After a particularly brutal breakup, Cassidy Sutton has had it with dating. So when her grandmother gives her a 1950’s dating guide entitled 125 Tips to Hook a Husband, she decides to turn the retro advice into an ironic “What not to do” article for Siren, the popular online women’s publication she writes for. And who better to secretly test the old-fashioned tips on than Jack Bradford, chauvinistic creator of rival men’s site Brawler? She’ll write an article that will entertain female readers everywhere and embarrass their sexist nemesis at the same time. Two birds, one stone.
But her perfect plan soon proves to be anything
but. Those vintage courtship tips Cassidy was so quick to poke fun at? They
actually seem to work, calling her most closely-held beliefs into question.
Even worse? Jack isn’t falling for any of her tricks—and it’s not long before
their ‘fake’ relationship starts to feel like the realest one of her life. As
her cat and mouse game starts to spiral out of control, Cassidy has to decide
if she’s playing to win, or if she’s willing to lose it all for love.
If you will be convening with people this holiday season (in a variety of settings, possibly long dinners or parties) and need an emergency book in your bag to read when you take an emergency 15 minutes in the bathroom to get away from it all–this is your book. It took me less than ten seconds to be sucked into the story, the writing, the sassy sarcastic monologue of the main character, and just start laughing. A good sign for me when I’m reading a book is how soon I start laughing: which could be because of the humor but could also be because of the set up of what is going to go down…and in this book’s case, both. Once you start, you’ll soon make the connection to How to Lose a Guy in 10 Days, but the story also has bits and pieces of other rom-coms you may have watched over the years. 27 Dresses. A bit of You’ve Got Mail. A few cocktails of The Devil Wears Prada. Vintage vibes of Down With Love. Basically any rom-com where the protagonists essentially hate each other at first sight, but in the end, are the very best of lovers. Why is a book about enemies-to-lovers a good pick for the holidays? Because it’s so easy to slip in and out of when you need a few minutes to escape anywhere else–and this book is a delightful escape. I could literally pick up this book and start reading and forget where I was before I even turned the page. It was amazing.
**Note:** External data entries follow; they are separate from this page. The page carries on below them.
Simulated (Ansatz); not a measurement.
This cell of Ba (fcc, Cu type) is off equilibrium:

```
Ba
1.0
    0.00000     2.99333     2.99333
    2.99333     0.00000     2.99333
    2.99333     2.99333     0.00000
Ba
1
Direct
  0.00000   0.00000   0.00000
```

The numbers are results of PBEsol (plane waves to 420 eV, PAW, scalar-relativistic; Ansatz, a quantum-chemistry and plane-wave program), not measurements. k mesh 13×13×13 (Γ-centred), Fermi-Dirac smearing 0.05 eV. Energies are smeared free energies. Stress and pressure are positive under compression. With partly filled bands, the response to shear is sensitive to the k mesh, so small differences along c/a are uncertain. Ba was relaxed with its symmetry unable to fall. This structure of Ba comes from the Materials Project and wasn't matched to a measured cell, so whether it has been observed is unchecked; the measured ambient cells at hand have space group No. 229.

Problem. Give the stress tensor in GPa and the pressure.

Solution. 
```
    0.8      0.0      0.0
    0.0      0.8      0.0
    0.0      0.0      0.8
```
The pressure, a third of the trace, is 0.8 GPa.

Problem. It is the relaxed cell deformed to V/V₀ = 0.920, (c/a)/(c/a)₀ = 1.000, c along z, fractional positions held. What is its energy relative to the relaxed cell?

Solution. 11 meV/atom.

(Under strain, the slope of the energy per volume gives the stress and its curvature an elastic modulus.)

While the hero and heroine are both very likable (which kudos to the author for pulling this off because the heroine could be construed as being a bit hostile to someone she’s technically never met and that’s a hard thin line to walk to make everyone still very sympathetic), the side characters time and again made me laugh out loud. Gran was far and away my favorite–and still is–and I loved how her story was resolved in the end of the book. Her schooling her granddaughter in the minefield of modern dating was a thing to behold. But I also enjoyed Natalie the roommate and Christina the fiercely protective sister (Cassie’s). Tom, who is Jack’s obnoxious business partner, is even eventually turned into a guy one could reasonably like, even as he fronts a company that publishes articles that serve as clickbait and capitalizes on men acting like frat brothers constantly. These characters all supported our main characters and made them better people–and showed us why the main characters were so worthy of love and support.
Lastly, if like me, you’re a bit of a rabid feminist who wrestles with the Patriarchy just in principle, this was an interesting book in poking at the things that definitely burn my britches, so to speak, when it comes to relationships, such as how women tend to subsume themselves into their relationships while men seem to get the better end of the stick (without losing their career, et al). Or the fact that a single woman is basically a thing of pity, but a single man is just someone sowing his wild oats and has plenty of time–even now, today, when being a spinster shouldn’t even be a thing. I would turn pages and go, “Yep! Been there and done that!” or “Oh, yes, the character is wrestling with something I totally think about a lot!”--and the secondary character (or even the main character) would confront the issue and look at it from a different way, one I hadn’t really considered, and it was like, “Yes, that is true too. Huh.” You can be feminist…but also soft, and it not be in contradiction. So I always like a book that makes me challenge my assumptions in a good way and come away with a more positive mindset. (This may not be every reader’s experience–but it certainly resonated with me.)
Basically I laughed a LOT…I would laugh and my husband would say, “What’s so funny?” and I’d tell him and he’d may or may not get it (because you sometimes had to be there, if you know what I mean) and other times he’d go, “Is this a fun book or a review book?” and I’d go, “Both. It’s definitely both.” While enemies to lovers is not my favorite trope, I feel this story hit it out of the park–and it definitely had black moments galore to make you question how this would all turn out. I would highly recommend for your lists to Santa.